To put it simply, our speaker is a tree fan. Leaves, trunks, branches—he celebrates the whole package. Why else would he be so totally bummed about the chopping of "my aspens dear" (1)? That first line is interesting, and it tells us a lot about this guy. (We're just assuming the speaker's a he, because Gerard Manley Hopkins was a he, and we don't have any indication in the poem of who, exactly, the speaker really is.) Those trees are more than just background scenery. They're dear to him. He feels specially connected to them—hence the possessive "my."
Given this guy's passionate connection to the trees, it's not surprising that his imagination is charged with vivid, personified descriptions of these Binsey poplars. He sees them as soldiers and picnickers, but the speaker goes beyond that. He sees these trees as symbols of a natural environment that is fragile, tender, and irrevocably changed by human interference.

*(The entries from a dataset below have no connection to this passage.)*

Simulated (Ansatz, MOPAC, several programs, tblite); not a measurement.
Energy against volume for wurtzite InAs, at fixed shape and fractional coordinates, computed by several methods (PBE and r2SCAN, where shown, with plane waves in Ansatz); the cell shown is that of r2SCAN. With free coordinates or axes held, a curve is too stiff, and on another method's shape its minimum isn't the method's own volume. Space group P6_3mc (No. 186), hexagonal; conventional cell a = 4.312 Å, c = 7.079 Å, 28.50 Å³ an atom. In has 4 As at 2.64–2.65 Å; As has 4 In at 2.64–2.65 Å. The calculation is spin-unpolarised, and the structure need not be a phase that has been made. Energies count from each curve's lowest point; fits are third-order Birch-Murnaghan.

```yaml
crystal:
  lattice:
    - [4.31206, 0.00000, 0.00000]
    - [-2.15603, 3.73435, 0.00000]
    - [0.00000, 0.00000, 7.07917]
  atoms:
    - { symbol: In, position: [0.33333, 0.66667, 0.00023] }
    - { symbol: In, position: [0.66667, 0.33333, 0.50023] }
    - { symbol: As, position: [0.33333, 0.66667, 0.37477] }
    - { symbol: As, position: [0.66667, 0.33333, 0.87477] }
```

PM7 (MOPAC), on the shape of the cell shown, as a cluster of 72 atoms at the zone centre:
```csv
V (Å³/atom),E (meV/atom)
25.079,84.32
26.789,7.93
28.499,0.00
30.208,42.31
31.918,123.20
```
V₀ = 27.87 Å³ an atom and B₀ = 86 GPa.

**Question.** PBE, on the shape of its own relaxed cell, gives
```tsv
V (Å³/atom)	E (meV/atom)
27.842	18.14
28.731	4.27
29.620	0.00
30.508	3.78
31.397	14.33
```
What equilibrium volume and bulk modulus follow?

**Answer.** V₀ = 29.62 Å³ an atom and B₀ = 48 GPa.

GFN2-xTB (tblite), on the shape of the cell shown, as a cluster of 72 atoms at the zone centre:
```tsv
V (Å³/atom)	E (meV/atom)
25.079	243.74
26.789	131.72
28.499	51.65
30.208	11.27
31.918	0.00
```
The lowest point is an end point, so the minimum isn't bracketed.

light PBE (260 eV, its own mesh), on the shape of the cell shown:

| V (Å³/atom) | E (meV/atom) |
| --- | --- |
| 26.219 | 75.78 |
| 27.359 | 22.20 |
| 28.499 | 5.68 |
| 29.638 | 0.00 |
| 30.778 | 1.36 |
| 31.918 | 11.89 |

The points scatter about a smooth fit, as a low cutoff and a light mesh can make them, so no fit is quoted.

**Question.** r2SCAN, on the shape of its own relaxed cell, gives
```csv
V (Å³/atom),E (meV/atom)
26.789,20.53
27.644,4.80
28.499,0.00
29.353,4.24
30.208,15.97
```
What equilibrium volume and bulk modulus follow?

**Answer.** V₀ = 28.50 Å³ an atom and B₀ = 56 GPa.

It's this big-picture view of things that most matters to our speaker. Sure, he loved those trees, but more than that he understood that those trees were just one small part of Nature that the world will never get back. The speaker understands that even attempts to "improve" Nature will forever change things. Once humanity starts meddling, Nature's never the same.
So sure, you might be tempted to think that the speaker is just a tree nut (an acorn maybe), but there's more to him than that. He's got a deep appreciation for the natural world and a perceptive view of how humanity's thoughtlessness can so easily and totally change our natural environment. This poem, then, is his way of giving us all a heads-up before there's nothing of the environment left unspoiled by human influence. Good lookin' out, man.